Wednesday, September 9, 2009

The Bravest Of The Brave

You see, for Rick Rescorla, this was a natural death. People like Rick, they don’t die old men. They aren’t destined for that and it isn’t right for them to do so. It just isn’t right, by God, for them to become feeble, old, and helpless sons of bitches. There are certain men born in this world, and they’re supposed to die setting an example for the rest of the weak bastards we’re surrounded with.” Dan Hill
You see the ammo above? It was taken by a Marine Captain on November 10, 2004 during the battle of Fallujah just prior to sending the 155mm round down range in support of Marine Infantry.
The handwritten message written by the Marine Captain: "In Memory of Rick Rescorla. Fought in IA Drang '65. Killed at WTC on 9/11. Avenged 10 Nov. 2004."
Now who was Rick Rescorla?
Well, he was the bravest man I ever met.

In August 1998, I started working for Morgan Stanley. The office was in the Trade Center. The first person I met on the first day was Rick Rescorla. He was head of Morgan Stanley's Corporate Security and he took my fingerprints. I was a little nervous, but he put me immediately at ease.

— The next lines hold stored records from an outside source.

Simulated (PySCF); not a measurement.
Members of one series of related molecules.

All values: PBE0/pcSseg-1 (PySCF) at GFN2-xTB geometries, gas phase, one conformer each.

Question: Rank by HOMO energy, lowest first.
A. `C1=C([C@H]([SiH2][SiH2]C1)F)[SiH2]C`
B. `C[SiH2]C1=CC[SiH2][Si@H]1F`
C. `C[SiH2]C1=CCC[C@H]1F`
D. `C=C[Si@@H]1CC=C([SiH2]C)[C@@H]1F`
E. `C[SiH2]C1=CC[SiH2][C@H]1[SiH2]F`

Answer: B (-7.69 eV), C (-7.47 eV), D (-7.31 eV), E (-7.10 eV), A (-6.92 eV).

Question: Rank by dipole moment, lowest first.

This is Rick's story in a nutshell.

Rick was born in Cornwall, England which is Southern England. During the buildup for D-DAY lots of U.S. Servicemen were stationed in Cornwall. Rick was a young boy at the time, and the American GI's would take the time to play with him, give him rides on their jeeps, etc. It made a lasting impression on Rick.

He knew as a young boy that he wanted to be a soldier.

In his teens, he joined the British army, became a paratrooper, and led a unit fighting guerrillas and insurgents in Cyprus. After that, he fought guerrillas and insurgents in Zambia.

In 1964 he migrated to the United States for a specific purpose: he wanted to join the U.S. Army to fight Communists in Vietnam.

In April 1965, Rick was commissioned as a United States Officer of Infantry out of Fort Benning, Georgia. Five months later, he was commanding a platoon of 44 men in Vietnam.

It's in Vietnam where the legend of Rescorla took hold.

Rick's heroic's in Viet Nam were documented in the bestseller We Were Soldiers Once...And Young. Later made into a Mel Gibson Movie. Rick was a main character in the book, and appeared on the cover.

In Vietnam, Rick earned the nickname "hardcore".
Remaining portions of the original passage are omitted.